Sunday, August 19, 2012

Glossary Entry: Crawlers

If you've read Whom the Gods Love, you may have noticed my interest in mythology and folklore. As long as I can remember, being interested in writing and reading, mythology and folklore have always held my intense interest. The idea of being able to create my own myths and legends for a world was exciting and fun.

As I began writing Whom the Gods Love, I started up a glossary for the series. It seemed the easiest way to keep track of all the people, places and things I continually referenced throughout the work. After I finished the first book, looking back at the glossary I realized that it often held far more detail about some of the entries than the book ever went in to.

I thought including some glossary entries would be a fun way to reveal parts of the world of Tanavia without spoiling too much of the story, particularly if I picked entries that I knew weren't integral to the main plot of the story. So here's the first entry I've chosen. I hope you enjoy it!

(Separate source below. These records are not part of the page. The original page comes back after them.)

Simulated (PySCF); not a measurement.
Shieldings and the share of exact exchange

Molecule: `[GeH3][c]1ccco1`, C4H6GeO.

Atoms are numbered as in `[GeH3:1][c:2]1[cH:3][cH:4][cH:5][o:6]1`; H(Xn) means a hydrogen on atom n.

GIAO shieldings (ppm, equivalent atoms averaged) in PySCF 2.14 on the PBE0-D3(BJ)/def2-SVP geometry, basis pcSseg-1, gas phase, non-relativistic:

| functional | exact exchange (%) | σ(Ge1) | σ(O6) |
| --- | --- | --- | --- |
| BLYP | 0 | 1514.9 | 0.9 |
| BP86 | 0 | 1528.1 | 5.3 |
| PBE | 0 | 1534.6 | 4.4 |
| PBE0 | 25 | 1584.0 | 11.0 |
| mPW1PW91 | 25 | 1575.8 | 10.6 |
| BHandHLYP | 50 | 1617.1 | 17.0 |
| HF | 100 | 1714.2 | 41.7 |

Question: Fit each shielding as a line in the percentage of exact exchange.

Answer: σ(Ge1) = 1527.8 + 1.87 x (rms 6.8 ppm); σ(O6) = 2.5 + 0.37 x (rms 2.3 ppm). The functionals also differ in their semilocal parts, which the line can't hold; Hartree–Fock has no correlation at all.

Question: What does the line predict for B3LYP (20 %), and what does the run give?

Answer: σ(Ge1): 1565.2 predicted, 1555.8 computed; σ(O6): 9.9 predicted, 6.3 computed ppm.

·        Crawlers - Crawlers are huge worms (adults ranging in size from 40 to 80 feet in length) that travel deep underground and eat early in the morning. There is a saying on Tanavia, “Only the early worm catches the bird.” This saying comes from the fact that crawlers enjoy feasting on the nests of rocs. Baby rocs are their favorite prey. Crawlers can sense heat even from deep within the earth. In the early morning hours, when the parents of the young rocs have gone off to look for food, the babies will sometimes fall out of the nest in anticipation of their meal. If they do not make it back up to the safety of the rocky crevices where their nests are, they are likely going to become the meal of a crawler. Crawlers will also make a quick meal of a traveling party if the group has not taken care to sleep atop hard ground when in crawler territory. Around the same time as the dew begins to settle in the morning, men will disappear from a camp, bedding and all, into the mouth of a crawler. Crawlers have mouths capable of opening wide enough to easily swallow a man whole. Unfortunately for the victims of a crawler attack, they have no teeth. Instead, they have a very tough leathery interior to their mouths that is extremely slick with saliva. The tough, slimy orifice makes it difficult for the prey to claw or cut their way out. The walls of the throat and digestive track of a crawler are also very muscular. Yet they do not constrict the life out of their prey. The final unhappy factor in being eaten by a crawler; they eat their prey feet first. This is particularly gruesome for the victim because the airway and the digestive track of a crawler is the same common passageway right down to the fork where air is funneled into the lungs and food is funneled into the stomach. Due to the unique qualities of the crawler’s digestive system, it can take the crawler days to fully pass a meal into its stomach. In order for the crawler to breathe while it eats these large meals, it must lodge food tightly into the passageway to the stomach until it had fully passed beyond the common duct. The prey, awash with oxygen, can still live while its lower extremities are being digested.  Some men say they can tell when they are near a colony of crawlers by the faint, muffled screams coming from beneath the ground. Crawlers have no known predators, but adult roc pairs have been known to take one down in defense of their nestlings.